In the case of the lottery a seed provided to the function that uses block hash can be used to remove the interference from all the parties (miners and house).

The seed is selected by the 'house' previous to the beginning of the lottery. The house encrypts it and provides a public key for it. When the block at which the lottery plays is reached, the house uses the seed (known only to the house until that point) and the blockhash to calculate the random number. The house publishes the private key allowing the seed word to be decrypted so that everyone who wishes can verify the process.

In this approach: The miners can influence the blockhash but not the seed. The house knows the seed but not the blockhash The ticket holders can verify the seed.

Other than that, the blockhash should work perfectly fine for random number generation in anything else.

Any objections to this?

1 Answer 1


There are two things to think about with this sort of approach:

  1. Consider the Sybil attack where the miner and the "house" are the same entity (or otherwise colluding).
  2. Consider the possibility of the "house" refusing to reveal the seed.
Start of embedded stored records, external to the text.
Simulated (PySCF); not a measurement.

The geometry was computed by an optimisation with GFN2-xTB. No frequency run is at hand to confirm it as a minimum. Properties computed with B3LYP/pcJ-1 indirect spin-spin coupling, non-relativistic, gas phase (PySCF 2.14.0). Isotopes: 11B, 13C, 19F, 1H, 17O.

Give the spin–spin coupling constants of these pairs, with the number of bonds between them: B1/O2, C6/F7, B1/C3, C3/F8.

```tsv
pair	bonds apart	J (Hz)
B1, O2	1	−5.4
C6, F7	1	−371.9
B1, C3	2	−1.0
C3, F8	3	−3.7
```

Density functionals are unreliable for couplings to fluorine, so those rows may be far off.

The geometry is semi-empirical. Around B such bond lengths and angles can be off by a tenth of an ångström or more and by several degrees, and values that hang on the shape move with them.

The latter can probably be taken care of via some deposit that's forfeited (and distributed to other participants?) if the seed isn't revealed, but be careful to think through how big the deposit has to be to protect against Sybil attacks where the "house" is also another type of participant (e.g. a bettor with a large wager).

This general approach is known as a commitment scheme, and the way I typically see it implemented in Ethereum is with hashing, not encryption. The "house" commits to a seed by publishing its hash to the smart contract. When it's time, the "house" then reveals the seed by publishing it to the smart contract, which can easily verify keccak256(seed) == commitment.